These failures were pretty common.

So the good news is that the latest release does solve the problem. It contains a completely new package dependency resolution algorithm based on constraint solving.

The problem space is this: we've got a bunch of packages, say A, B, C, D.
Diamond dependency graph

We've got a bunch of versions of of those packages, let's say:

A-1.0, A-1.1
B-1.0
C-1.0, C-2.0.
D-1.0, D-1.1

Each package version has dependencies on other packages along with version constraints, for example A-1.0 might need C >= 1 and A-1.1 might need C >= 2. Then given a goal like A >= 1, we have to pick exactly one version of package A and one version of C and so on recursively until we have picked a package version to satisfy each dependency. So even if we can get to a package by following two different dependency paths, we must end up picking the same version. That's what it means to avoids inconsistent dependencies. Of course the version we pick for a package has to satisfy the version constraints of all the packages that depend on it.

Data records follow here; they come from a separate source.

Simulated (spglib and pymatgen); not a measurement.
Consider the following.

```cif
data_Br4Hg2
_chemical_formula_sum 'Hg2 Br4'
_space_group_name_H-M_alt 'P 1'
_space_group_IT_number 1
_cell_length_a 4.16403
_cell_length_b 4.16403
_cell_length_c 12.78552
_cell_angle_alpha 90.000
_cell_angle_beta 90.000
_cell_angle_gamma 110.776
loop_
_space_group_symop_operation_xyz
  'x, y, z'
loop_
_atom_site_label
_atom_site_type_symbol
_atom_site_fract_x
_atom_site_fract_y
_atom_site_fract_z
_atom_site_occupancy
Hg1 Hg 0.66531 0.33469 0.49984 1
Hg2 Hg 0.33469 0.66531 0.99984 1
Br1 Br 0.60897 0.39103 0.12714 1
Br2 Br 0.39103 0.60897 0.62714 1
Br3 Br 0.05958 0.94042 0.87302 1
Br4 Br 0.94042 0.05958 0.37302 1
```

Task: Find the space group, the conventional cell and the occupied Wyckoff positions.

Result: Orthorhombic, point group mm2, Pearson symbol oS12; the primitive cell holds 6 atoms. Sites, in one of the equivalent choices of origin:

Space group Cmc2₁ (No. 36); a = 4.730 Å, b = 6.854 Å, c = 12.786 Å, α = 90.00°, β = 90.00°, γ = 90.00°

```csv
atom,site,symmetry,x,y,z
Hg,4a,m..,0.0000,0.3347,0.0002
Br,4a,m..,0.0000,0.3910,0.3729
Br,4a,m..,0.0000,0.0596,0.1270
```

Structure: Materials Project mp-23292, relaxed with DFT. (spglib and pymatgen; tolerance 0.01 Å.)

The problem space can actually get extremely large. In theory each choice about a package version is independent. In the above example supposing we have to pick a version of A, B, C and D then we have two choices for A, one choice for B and two choices for C and D which gives us 2*1*2*2 combinations overall. It is clear that we cannot explore the entire space of combinations because it's exponential in size. That may not seem important for this example with just 4 packages but there are over 700 packages on hackage and we'd like to be able to install most of them at once. We need to apply some smarts.

Note that this is actually an NP-complete problem. It's possible to encode 3-SAT into the package dependency problem. Fortunately most real instances are fairly easy so we need not give up hope.

Ultimately we have to make choices between versions of a package and we have to end up with a consistent set of choices (or fail). It makes sense therefore to keep track of which versions of which packages are still valid choices. We can make the problem easier if we can eliminate choices that we know would lead to impossible or inconsistent solutions. We can propagate information both up and down the dependency graph to help us eliminate choices.

For example supposing we looked at D-1.0 and D-1.1 and we discovered that D-1.0 could not possibly be built on our operating system but D-1.1 could. If later on we discover we need some version of D then we only have one possibility so we can pick it right away. More interestingly, it might also allow us to eliminate a choice higher up. Supposing for the sake of argument that C-1.0 needed D-1.0 and would not work with D-1.1 then by eliminating D-1.0 we can also eliminate C-1.0.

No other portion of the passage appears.